UK’s first ever Deferred Prosecution Agreement for corporate bribery offence for foreign subsidiary’s actions
Author: Kevin Cooper (pictured)
The Rt. Hon. Sir Brian Leveson approves the first Deferred Prosecution Agreement in English legal history.
On 30 November 2015, Lord Justice Leveson made history by giving the court seal of approval to the first Deferred Prosecution Agreement (“DPA”) since the concept was introduced by the Crime and Courts Act 2013 (“the Act”).
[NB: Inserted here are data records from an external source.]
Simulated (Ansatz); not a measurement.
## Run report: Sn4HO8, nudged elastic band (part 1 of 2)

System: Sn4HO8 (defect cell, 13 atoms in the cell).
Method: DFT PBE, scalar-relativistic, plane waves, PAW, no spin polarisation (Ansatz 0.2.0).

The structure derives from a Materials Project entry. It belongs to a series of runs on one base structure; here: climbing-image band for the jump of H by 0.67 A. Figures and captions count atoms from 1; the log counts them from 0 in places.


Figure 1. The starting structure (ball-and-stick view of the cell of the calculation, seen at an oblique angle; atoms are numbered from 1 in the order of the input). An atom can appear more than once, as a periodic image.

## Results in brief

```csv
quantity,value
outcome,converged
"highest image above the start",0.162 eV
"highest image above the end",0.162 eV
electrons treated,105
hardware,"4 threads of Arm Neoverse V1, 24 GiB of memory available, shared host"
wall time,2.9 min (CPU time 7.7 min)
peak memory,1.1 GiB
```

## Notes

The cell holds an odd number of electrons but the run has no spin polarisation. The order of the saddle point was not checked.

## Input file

Similar to the US style plea bargain, the purpose of a DPA, in the words of Lord Justice Leveson “is to provide a mechanism whereby an organisation… can avoid prosecution for certain economic or financial offences by entering into an agreement on negotiated terms”. A key distinction between a DPA and the US plea bargain, however, is the requirement that a DPA be approved by the court to determine that the settlement is: i) in the interests of justice; and ii) fair, reasonable and proportionate in its terms. A DPA only comes into force once court approval has been obtained, ensuring that the court retains an element of control over the resolution of cases arising from alleged criminal conduct. The DPA along with the court’s reasons for approving the DPA must then be published.
The first DPA arose out of instances of bribery discovered by Standard Bank Plc (now ICBC Standard Bank) in connection with the private placement by one of its subsidiaries of $600m of sovereign debt to finance the Tanzania government’s development plan for electricity, water and other infrastructure. Within weeks of discovery of the potential bribery, Standard Bank instructed external counsel to investigate the suspicious activity. Following the investigation, a self-report was made to both the Serious Fraud Office (“SFO”) and the Serious and Organised Crime Agency for a potential breach of Section 7 of the Bribery Act 2010, being the failure by an organisation to prevent instances of bribery.
No allegation that Standard Bank knowingly participated in an offence of bribery was maintained by the SFO. The offence was limited to the allegation that the bank had insufficient systems in place to prevent associated persons from engaging in corrupt activities. The material disclosed by the internal investigation was insufficient to support a defence to that allegation as: i) the applicable policy was unclear and was not reinforced effectively to employees; and ii) the bank’s training did not provide sufficient guidance about relevant obligations and procedures.
Standard Bank and the SFO subsequently concluded a DPA which required, amongst other things:
1. payment of compensation of US$6 million plus interest;
2. disgorgement of profit from the transaction of US$8.4 million;
3. payment of a financial penalty of US$16.8 million. This figure was determined as being broadly comparable to a fine that would have been imposed by a court following conviction after a guilty plea, with a one third reduction to represent the early admission of responsibility;
4. past and future co-operation with the relevant authorities in all matters relating to conduct arising out of the current circumstances; and
5. submitting to an independent review of the bank’s existing internal anti-bribery and corruptions controls, policies and procedures.
On 30 November, the DPA was determined by Lord Justice Leveson to be in the interests of justice. Factors of particular significance cited in that decision were the promptness of the self-report, full disclosure of the internal investigation, the extent of Standard Bank’s co-operation with the SFO and the bank’s agreement to submit to an independent review of its anti-corruption policies.
In making his declaration as to the adequacy of the DPA, Lord Justice Leveson took care to emphasise the pivotal role played by the court in the assessment of the terms of the DPA in order to negate any question that the parties had negotiated a private compromise of criminal conduct in a manner not consistent with the public interest. The fact that the DPA would be made public was also highlighted by him as a means by which the agreement may be subject to public scrutiny and therefore serve as deterrent against bribery offences. The judge’s concluding remark was to quote from an earlier judgment in the same matter in which he reasoned that Standard Bank’s decision to self-report and its recognition of its serious failings had no doubt gone a long way to repair and enhance the bank’s reputation.
The judgment from Lord Justice Leveson leaves no doubt of the judiciary’s willingness to engage with the new process of DPAs and the pains taken to assure the public that such agreements are there to serve the interests of justice. There is also a clear message from the judiciary that the self-reporting of crimes, whilst no guarantee of a DPA, will be viewed favourably by the authorities and the court.